2.3 Choose the Aerosol Source Mass Distribution and Center Mass Carefully

When using a DMA with an electrometer to calibrate a CPC (Liu and Pui 1974), one selects aerosol from the side of the underlying distribution larger than the peak, to minimize the population of large particles, which may become multiply charged. Here, where we wish to minimize the number of uncharged particles, we suggest the use of the opposite strategy, that is to select aerosol with the CPMA from the side of the distribution smaller than the peak, to minimize the possible population of small uncharged particles.

3 UNCERTAINTY ANALYSIS

For the CPMA, the mass-to-charge ratio (M/N _q) is given by

for rotational speed ² ω, voltage V, outer cylinder radius r_o , inner cylinder radius r_i , and elementary charge e. For the commercial CPMA (Cambustion), the radii of the cylinders are 60 mm and 61 mm; these dimensions could be gauged to within m—therefore, the uncertainties on the absolute radii are insignificant. However, the uncertainty on the gap is significant; given the gap between the cylinders is small compared with their radii, the field between cylinders approximates as the field strength between parallel plates, linear in the gap size. The law of propagation of uncertainties was used for M ₊₁ as a function of V, ω, r_o , and r_i , with the logarithmic term approximated as (r_o −r_i ). The probability distribution of the cylinder radii was assumed uniform; therefore, the standard uncertainty in these was estimated as m (Taylor and Kuyatt 1994). Using these assumptions, the combined standard uncertainty in M ₊₁ is

Assuming the above measurement tolerances and standard uncertainties in V and ω each of 0.5%, .

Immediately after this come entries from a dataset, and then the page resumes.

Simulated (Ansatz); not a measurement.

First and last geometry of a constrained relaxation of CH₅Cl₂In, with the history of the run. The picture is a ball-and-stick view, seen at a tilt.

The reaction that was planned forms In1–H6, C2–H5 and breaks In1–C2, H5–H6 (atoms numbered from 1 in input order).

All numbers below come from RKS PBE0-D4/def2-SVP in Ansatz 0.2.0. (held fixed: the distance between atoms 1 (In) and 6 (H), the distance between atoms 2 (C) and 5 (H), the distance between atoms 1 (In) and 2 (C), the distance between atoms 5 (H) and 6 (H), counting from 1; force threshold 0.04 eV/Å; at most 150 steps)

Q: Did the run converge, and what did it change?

We now consider the electrometer, where the charge concentration is given by . The standard uncertainty in I and Q is each assumed to be . Again, by using the law of propagation of uncertainties, we calculate the combined standard uncertainty in the aerosol electrometer to be approximately 1.5%. Further propagating this with gives a combined standard uncertainty for the system of ≈2%.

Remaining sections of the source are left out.